When I’m down, I just draw some roses/on a pretty piece of paper/…halfway through I feel so much better/I imagine happiness/and it runs right to me, such amazing beauty–Georgia Ann Muldrow, “Roses”

Things have been noticeably quiet around here, so I thought I’d tell you about what’s been going on and what I’ll be up to next.

About 3 weeks ago today, I became a casualty of this recession: I was laid off from my job. During those first few days, I felt so many different emotions at different times. First I was sad (I cried for the better part of the afternoon on day 1), then I was angry (why me?!), and then scared sh*tless (how will I pay my rent?).  I had to take an extended time away from updating my blog to go through all of these emotions, and to take some time to reflect and map out my next moves. But as time went on and as the biggest snowstorm in DC’s history blew through my hood, I started to feel, despite it all, happy.
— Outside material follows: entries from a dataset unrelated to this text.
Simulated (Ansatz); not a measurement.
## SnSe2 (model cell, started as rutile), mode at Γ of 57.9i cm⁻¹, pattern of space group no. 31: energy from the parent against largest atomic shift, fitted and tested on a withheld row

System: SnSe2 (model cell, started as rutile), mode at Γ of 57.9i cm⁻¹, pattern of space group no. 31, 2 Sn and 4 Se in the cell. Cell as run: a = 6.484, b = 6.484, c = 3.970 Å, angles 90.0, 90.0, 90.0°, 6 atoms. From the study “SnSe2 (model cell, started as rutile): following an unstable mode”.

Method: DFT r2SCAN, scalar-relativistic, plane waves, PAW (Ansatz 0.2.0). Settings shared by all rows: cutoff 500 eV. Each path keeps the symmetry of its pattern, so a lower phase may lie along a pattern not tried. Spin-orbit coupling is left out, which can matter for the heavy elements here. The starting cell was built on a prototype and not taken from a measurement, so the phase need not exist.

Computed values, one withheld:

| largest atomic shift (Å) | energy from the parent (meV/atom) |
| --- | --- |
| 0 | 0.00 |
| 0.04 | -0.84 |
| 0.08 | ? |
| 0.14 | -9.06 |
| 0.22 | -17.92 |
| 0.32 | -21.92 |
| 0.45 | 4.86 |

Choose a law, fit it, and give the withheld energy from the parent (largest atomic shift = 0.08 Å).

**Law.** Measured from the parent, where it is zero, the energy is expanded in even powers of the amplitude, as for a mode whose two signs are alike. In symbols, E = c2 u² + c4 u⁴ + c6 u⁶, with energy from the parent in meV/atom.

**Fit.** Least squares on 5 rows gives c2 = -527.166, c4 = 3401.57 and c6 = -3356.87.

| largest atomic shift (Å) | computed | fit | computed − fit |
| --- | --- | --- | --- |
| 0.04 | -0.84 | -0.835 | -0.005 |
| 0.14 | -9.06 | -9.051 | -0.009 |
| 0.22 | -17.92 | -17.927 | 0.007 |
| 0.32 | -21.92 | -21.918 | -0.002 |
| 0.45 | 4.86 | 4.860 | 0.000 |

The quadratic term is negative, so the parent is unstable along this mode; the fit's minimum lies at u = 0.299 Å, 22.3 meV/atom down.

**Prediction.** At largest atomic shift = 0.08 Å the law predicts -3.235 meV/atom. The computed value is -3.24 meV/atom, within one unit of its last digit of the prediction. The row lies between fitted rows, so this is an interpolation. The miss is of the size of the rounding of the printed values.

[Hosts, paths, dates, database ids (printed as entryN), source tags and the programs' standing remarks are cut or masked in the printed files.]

That isn’t to say that this time has been easy or that it isn’t stressful. Being unemployed is always difficult no matter what the circumstances were that lead you to it. I know Im not immune to the challenges that lie ahead, nor the present. But more than anything else, I’ve made the conscious decision to take this time of “(f)unemployment” to learn more about what it is I really want my career to look like, and how I want to pursue my own happiness from here on out.

Lately, I’ve been listening to the song “Roses” by Georgia Anne Muldrow:

The song challenged me to meditate on what was really important in my life, the things and people I had to feel grateful for, and the ways that God has continued to bless me. Everytime I feel frustrated or when sadness starts to creep up again, I try to think more about my strengths and less about my weaknesses. I focus on the few things that made me smile, the people who made me laugh throughout the day.

Soon after I discovered “Roses”  for the first time on Blip.fm, I came across an article about the artist who wrote and performed the song, from an issue of LA Weekly published just last year. She was discussing her philosophies on life, her new baby boy, and her music. One part of the article discussed the remix of “Roses” featuring rapper Mos Def, and how that moment caused a type of paradigm shift for her:

“It was an inspiring thing because the week that [Mos Def asked to remix her song ‘Roses’ for his new album], I stopped calling myself broke and started to follow certain spiritual laws one must observe in order to call oneself successful,” she says. “You can’t cancel out all the resources from the divine realm, which are trying to help you. I’m very inspired by what energies can be brought in through cleansing the bad habits and negative energies toward myself. Or directed toward what I think about myself. And that’s the most inspiring thing, because that’s what ‘Roses’ is about: finding happiness from within.”

Keeping the faith and staying positive during challenging times isn’t easy but I think I’m doing a little better than I thought I would. Every day I have to remind myself that I’m alive, that I’m capable, that I’m healthy, and that I have friends and family who love me.

My 26th birthday is in exactly a week. As I approach the second half of my 20s I find myself considering what I want 30 to look like. I sometimes wonder if I would have started my own company by then or if I’ll be married with children. Then I realize that there’s no exact way to predict where you’ll be 30, nor is it a magical age where everything will necessarily fall into place. The only thing I know for certain is taht I know and believe in my heart that I’ll be happy.

For now, I’m reminding myself just as Georgia Anne Muldrow sings in “Roses” that happiness and fulfillment–in my career, in my friendships, in love–is a journey. Every day I am striving to act on my knowledge that not only does my happiness start with me, but also that a little bit of faith really does and will go a long way.